Runtime operations: hooks, rate limiting, ops server, and replay¶

This guide shows a production composition pattern using:

HookedTransport for reusable message middleware,
RateLimitHook for ingress/egress control,
RuntimeOpsServer for /health, /ready, /metrics,
ReplayLog + ReplayRunner for audit and deterministic replay.

Recommended production shape¶

Build your base transport (LocalTransport, TcpTransport, or custom).
Wrap it with HookedTransport and register middleware hooks in deterministic order.
Add RateLimitHook as one of those hooks (usually early in chain).
Pass ReplayLog and MetricsCollector into AgentRuntime.
Create RuntimeOpsServer(runtime, metrics, host, port) and pass it as ops_server.
Enable identity_registry so unverified messages are dropped on verified receive paths.

End-to-end composition example¶

import asyncio

from converge.core.agent import Agent
from converge.core.identity import Identity
from converge.coordination.pool_manager import PoolManager
from converge.coordination.task_manager import TaskManager
from converge.extensions.rate_limit import RateLimitHook, RateLimiter, TokenBucketConfig
from converge.network.transport.hooks import HookedTransport
from converge.network.transport.tcp import TcpTransport
from converge.observability.metrics import MetricsCollector
from converge.observability.replay import ReplayLog
from converge.observability.runtime_ops import RuntimeOpsServer
from converge.runtime.loop import AgentRuntime


class MyAgent(Agent):
    def decide(self, messages, tasks):
        return []


async def main():
    identity = Identity.generate()
    agent = MyAgent(identity)

    base_transport = TcpTransport(host="0.0.0.0", port=9001, agent_id=agent.id)
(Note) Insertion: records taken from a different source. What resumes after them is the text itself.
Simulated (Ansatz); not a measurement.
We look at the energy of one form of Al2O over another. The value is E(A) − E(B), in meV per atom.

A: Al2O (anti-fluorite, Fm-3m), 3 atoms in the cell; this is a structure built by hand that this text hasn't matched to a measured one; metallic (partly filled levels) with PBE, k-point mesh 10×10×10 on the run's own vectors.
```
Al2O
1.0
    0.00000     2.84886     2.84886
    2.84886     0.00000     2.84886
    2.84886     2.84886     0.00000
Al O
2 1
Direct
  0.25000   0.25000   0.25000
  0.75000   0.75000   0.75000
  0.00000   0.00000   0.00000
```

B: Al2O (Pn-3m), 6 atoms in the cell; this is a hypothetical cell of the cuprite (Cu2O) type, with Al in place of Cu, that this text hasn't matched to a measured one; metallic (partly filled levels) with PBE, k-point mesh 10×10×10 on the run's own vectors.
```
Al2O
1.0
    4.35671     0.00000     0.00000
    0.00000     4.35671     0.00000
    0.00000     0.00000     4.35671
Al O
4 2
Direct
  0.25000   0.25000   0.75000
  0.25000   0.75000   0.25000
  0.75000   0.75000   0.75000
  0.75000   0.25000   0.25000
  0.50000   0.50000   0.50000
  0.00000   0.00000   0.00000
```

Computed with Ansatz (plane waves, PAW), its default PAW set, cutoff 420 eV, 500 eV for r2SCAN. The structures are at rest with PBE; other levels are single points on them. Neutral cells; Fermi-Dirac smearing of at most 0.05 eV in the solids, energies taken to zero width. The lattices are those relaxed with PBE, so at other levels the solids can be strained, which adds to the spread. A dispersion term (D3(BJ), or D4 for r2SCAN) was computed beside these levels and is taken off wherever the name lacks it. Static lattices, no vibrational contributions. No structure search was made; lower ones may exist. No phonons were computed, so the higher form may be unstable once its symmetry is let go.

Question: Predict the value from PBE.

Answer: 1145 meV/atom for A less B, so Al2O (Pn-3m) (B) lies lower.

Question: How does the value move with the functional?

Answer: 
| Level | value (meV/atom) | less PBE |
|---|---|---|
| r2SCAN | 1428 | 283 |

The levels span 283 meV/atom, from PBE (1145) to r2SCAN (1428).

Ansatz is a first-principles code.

    limiter = RateLimiter(
        global_config=TokenBucketConfig(capacity=200, refill_tokens_per_sec=100),
        sender_config=TokenBucketConfig(capacity=60, refill_tokens_per_sec=20),
        topic_config=TokenBucketConfig(capacity=120, refill_tokens_per_sec=40),
    )

    metrics = MetricsCollector()
    transport = HookedTransport(
        base_transport,
        hooks=[
            RateLimitHook(limiter, metrics_collector=metrics),
            # add custom MessageHook implementations here
        ],
    )

    replay_log = ReplayLog()
    pool_manager = PoolManager()
    task_manager = TaskManager()

    runtime = AgentRuntime(
        agent=agent,
        transport=transport,
        pool_manager=pool_manager,
        task_manager=task_manager,
        metrics_collector=metrics,
        replay_log=replay_log,
        health_check=lambda: True,
        ready_check=lambda: True,
    )

    ops_server = RuntimeOpsServer(runtime, metrics, host="127.0.0.1", port=9100)
    runtime.ops_server = ops_server

    await runtime.start()
    try:
        await asyncio.sleep(60)
    finally:
        await runtime.stop()


asyncio.run(main())

Hook ordering and failure behavior¶

pre_send hooks execute in registration order.
post_receive hooks execute in registration order.
Returning None drops the message.
Hook exceptions trigger on_error(stage, error, context) when provided.

Suggested order:

lightweight validation,
rate limiting,
normalization/enrichment,
policy enforcement.

Rate limiting guidance¶

Use global + sender + topic buckets together for defense in depth.
Prefer a shared store-backed limiter when you run multiple processes.
Monitor:
- rate_limit_ingress_dropped_total
- rate_limit_egress_dropped_total

Ops server guidance¶

RuntimeOpsServer exposes:

GET /health -> runtime health (200 or 503)
GET /ready -> runtime readiness (200 or 503)
GET /metrics -> Prometheus text from MetricsCollector

Typical deployment:

bind to loopback (127.0.0.1) or a private interface,
front with your platform ingress (TLS, authn/authz),
scrape /metrics with Prometheus and alert on drops/failures.

Replay workflows in production¶

Use replay for post-incident analysis, deterministic simulations, and regression checks.

import asyncio
from converge.observability.replay import ReplayRunner


async def replay_example(replay_log):
    runner = ReplayRunner(replay_log)

    # 1) Plan-only dry run
    plan = await runner.replay(
        direction="inbound",
        agent_id="agent-123",
        dry_run=True,
    )
    print(f"events planned: {len(plan)}")

    # 2) Execute into callback in timestamp order
    async def sink(message):
        # inject into a mock transport, validator, or test harness
        pass

    await runner.replay(direction="inbound", callback=sink)


asyncio.run(replay_example(replay_log))

Practical replay policy:

Keep replay logs immutable after export.
Filter by agent_id and direction for targeted incident replay.
Replay into non-production paths first (dry_run + callback harness).
Document dedupe/idempotency expectations for anything that can trigger side effects.